While home ownership is often promoted as part of the “American Dream” and a sound financial decision, another point of view might be considered. Home ownership may not be for everyone when considering these drawbacks:
- A home is not an investment. Over the past 120 years, the real return of the value of homes has been less than 0.5 percent a year,
- Home ownership can be a money drain. Mortgage payments and other costs, such as property taxes, maintenance, repair, insurance, and utilities can add up to a significant portion of a household budget.
- The mortgage tax deduction may not be worth it. If you do not itemize on your taxes, you will not get the benefit of this deduction.
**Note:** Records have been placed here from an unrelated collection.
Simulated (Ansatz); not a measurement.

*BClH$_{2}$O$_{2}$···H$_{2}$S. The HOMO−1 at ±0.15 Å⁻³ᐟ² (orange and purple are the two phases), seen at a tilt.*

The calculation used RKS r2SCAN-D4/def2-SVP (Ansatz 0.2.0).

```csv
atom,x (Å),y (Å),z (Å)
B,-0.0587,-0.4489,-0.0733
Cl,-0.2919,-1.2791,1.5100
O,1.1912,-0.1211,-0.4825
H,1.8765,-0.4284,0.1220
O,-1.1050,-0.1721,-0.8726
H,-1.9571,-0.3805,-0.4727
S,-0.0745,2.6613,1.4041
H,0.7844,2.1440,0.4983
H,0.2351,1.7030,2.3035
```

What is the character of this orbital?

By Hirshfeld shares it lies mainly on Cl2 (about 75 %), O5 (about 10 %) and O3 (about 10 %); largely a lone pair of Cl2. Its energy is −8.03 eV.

- Consider the “rent-price ratio.” This analysis is determined by dividing the average home sale price by the average annual rent. A ratio of 1 to 15 is considered a range when it is better to buy than rent. Between 16 to 20, you are getting in to risky buy territory. Over 21, it may be better to rent than buy. Be sure to also consider how much space you need. Homes are usually larger than apartments.
- People often buy a larger house than needed, resulting in higher mortgage, insurance, energy, and maintenance costs as well as higher property taxes.
For additional information on the financial drawbacks of home ownership, click here.
- Have students ask homeowners for suggestions they would offer to people planning to buy.
- Have students create a financial analysis comparing renting and buying for comparable housing.
- What factors might you overlooked when deciding to buy a home?
- How you decide whether to rent or buy your housing?